Despite the hype around AI’s disruption, recent statistics tell a very different and sobering story. 95% of AI pilots across all industries fail to achieve rapid revenue acceleration, and fintechs face even steeper odds, 75% of which fail. What adding a layer AI of complexity onto an already challenging regulatory environment is yet to be proven.
McConville believes there are predictable patterns in these statistics and that they are avoidable if you understand why they happen.
The Technology-First Trap
“The biggest mistake I see fintech companies make is starting with AI capabilities rather than customer problems,” McConville explains. “This approach is dangerous in any industry, but it’s particularly damaging in financial services where regulatory requirements add layers of complexity that can’t be retrofitted.”
McConville says customers don’t want sophisticated AI algorithms, but they do need software that works reliably. “Financial services customers aren’t asking for machine learning models. They’re asking for faster loan approvals, better fraud detection, and more personalized investment advice.”
It’s a crucial difference in mindset for builders. “When you start with customer problems, you naturally build solutions that can be explained, audited, and regulated.”
Data Infrastructure Challenges
Data quality and readiness account for 43% of AI project failures, and this challenge is amplified in financial services. Banks and fintech companies often have data scattered across legacy systems, with inconsistent formats and varying quality standards.
“The temptation is to use AI to clean and organize this data, but that approach creates a circular problem,” says McConville. “You need clean data to train effective AI models, but you’re trying to use AI to clean the data. The result is often AI systems that perpetuate existing data problems while adding new layers of complexity.”

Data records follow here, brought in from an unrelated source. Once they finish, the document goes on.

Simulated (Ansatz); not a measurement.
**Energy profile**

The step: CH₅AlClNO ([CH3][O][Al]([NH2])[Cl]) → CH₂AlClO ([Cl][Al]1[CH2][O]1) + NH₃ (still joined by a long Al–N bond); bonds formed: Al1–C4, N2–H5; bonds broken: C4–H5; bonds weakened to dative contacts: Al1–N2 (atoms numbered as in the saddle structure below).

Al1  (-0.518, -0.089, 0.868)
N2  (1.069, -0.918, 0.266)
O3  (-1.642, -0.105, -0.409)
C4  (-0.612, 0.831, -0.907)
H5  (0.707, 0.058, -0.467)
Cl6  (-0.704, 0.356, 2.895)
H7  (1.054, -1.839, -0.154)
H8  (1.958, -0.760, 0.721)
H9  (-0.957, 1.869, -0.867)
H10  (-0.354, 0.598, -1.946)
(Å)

Garbage in, garbage out, as the old adage goes.
A Practical Framework
McConville offers a practical framework for implementing AI successfully in fintech:
- Start with Regulatory Requirements: “Before writing any code, understand the regulatory framework your AI system must operate within. Design your AI architecture to meet these requirements from day one.”
- Define Success in Business Terms: “Whether it’s reducing loan processing time or improving fraud detection while maintaining customer satisfaction, ensure every stakeholder understands what success looks like.”
- Invest in Data Infrastructure First: “Don’t implement AI if your data is dirty or your infrastructure is unreliable. Clean your data and implement robust standardization, governance frameworks, and audit trails.”
- Build Explainability from the Ground Up: “AI shouldn’t be seen as an add-on feature. Design your models to be interpretable from the beginning. This may mean accepting slightly lower technical performance in exchange for regulatory compliance and business sustainability.”